The puppy and the extortionist
I arrested a young man once in a section of Central Village called ‘China Town’. The arrest was related to him collecting extortion from the taxi operators at the China Town taxi stand.
The arrest resulted in the search of his home, which revealed the most emaciated mammal I had ever seen walking nearby. It was a young puppy who was so hungry she was eating ash from a fire heap.
I always believe that if God puts a crisis in front of you he intends you to fix it. So I took the dog and found her a home. She cleaned up real well.
The extortionist, however, was a more difficult fix. He was a young man, not yet 20, who had a difficult past. His father died, he was raised in a children’s home and eventually taken from the home by his grandfather, who then died.

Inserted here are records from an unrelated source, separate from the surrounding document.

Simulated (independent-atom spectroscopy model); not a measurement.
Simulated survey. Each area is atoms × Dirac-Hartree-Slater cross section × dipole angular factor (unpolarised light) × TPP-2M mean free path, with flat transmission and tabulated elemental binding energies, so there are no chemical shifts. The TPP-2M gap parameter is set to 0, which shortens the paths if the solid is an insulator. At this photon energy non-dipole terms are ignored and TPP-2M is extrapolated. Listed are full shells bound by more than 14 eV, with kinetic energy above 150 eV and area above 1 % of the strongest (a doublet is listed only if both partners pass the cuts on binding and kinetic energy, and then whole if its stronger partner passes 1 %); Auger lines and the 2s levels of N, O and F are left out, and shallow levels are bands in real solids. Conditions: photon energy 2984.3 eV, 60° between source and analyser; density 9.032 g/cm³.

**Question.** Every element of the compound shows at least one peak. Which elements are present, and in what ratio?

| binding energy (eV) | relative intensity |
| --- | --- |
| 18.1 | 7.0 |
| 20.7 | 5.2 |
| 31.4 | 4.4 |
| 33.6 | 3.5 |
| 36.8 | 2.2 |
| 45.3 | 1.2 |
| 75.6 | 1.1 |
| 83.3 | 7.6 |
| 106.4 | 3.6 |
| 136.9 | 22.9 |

Someone like this is cannon fodder for the gangs. He is, in essence, a victim of circumstance. That being said, I offered him a job on a site as a labourer, which is all he qualifies for and he never turned up.
The HEART Institute will train him free of cost. He won’t attend. The reality is that this man, who has had an unfortunate life that has contributed to his being the deviant he now is, can earn more threatening the lives of working people than he can wielding a sledge hammer.
There is no moral compass that will chip in. He wasn’t taught those values, or maybe has chosen to reject them. I asked him: “Why do you think that taxi men who have to buy or rent their cars and drive up and down all day to earn a ‘bread’ should pay you for doing nothing other than ‘tuff up yu face’?”
He replied: “But dem a mek money.”
So in this man’s contorted logic, the fact that the men who labour every day are earning a dollar he is entitled to some of it. A job can’t help this man because it can’t compare with the lack of actual limited labour that goes into collecting extortion vs a real job.
The same goes for scammers. There is no way to create a society that pays an income comparable to scamming and extortion for that degree of limited effort. So there is not a lot on the creation of jobs platform that the Government can do to assist.
This man is, as I said, a victim of his circumstances, because he was not raised in the stable environment that is expected of most humans. Many, however, have come from government homes and have not decided to become parasites. Many made much of themselves.
The State’s first priority has to be that you don’t become a victim of him. Although, as a social scientist, I see where his creation is a failure of a few levels of societal structure. Character is formed by myriad factors, including the influences you experience in your personal and small spaces.
Although the State must ensure that children’s human rights to education and nutrition are not in any way violated, there is an expectation that your family provides you with the parenting to create your character. When external forces are then introduced in the absence of family the process can be impacted. So somewhere in there the family, maybe even the State, has failed him.
So what now? He is a threat to society. He is not like the aforementioned puppy that can just be fed or relocated. He is, based on historical precedent, almost certain to be in prison or dead before his 25th birthday. He is already a criminal and a member of a gang, although we couldn’t charge him because of the mountain of evidence required to mount that type of case.
The men who are mirrors of this man number in the thousands. They don’t believe in being paid for the job they do or the qualifications they have studied for. They don’t believe in being paid to satisfy their needs. They believe they should earn based on their wants!
They are willing to take what others have. They are willing to kill you for what you have. Relocating them to prison the same way I relocated the puppy will not do anything to alter their character. They will just come out meaner.
So what is the solution to deal with the criminals already created? You won’t like the answer. The only solution is sentences that end with their youth. We have to ensure that once the long arm of the law gets them in their grasp, we don’t let go. This goes against the principle of our current penal system. Our penitentiaries are now called “rehabilitation” centres. We have developed probation and parole programmes that release prisoners back to society to complete their sentences. It’s not going to work. They are not going to come out better. They are in fact going to come out worse.
As a social scientist I feel the pain of our leaders to admit that there is no social solution post the creation of a criminal. So the effort to effect change must be proactive. It begins in the home. Families, not communities, create gangsters. The community just provides the playground for it to develop.
So if that young extortionist was a child, not a grown man, and you were to move him to another country without gangs or garrisons this story could have ended differently.
And his story is replicated with basic differences everyday.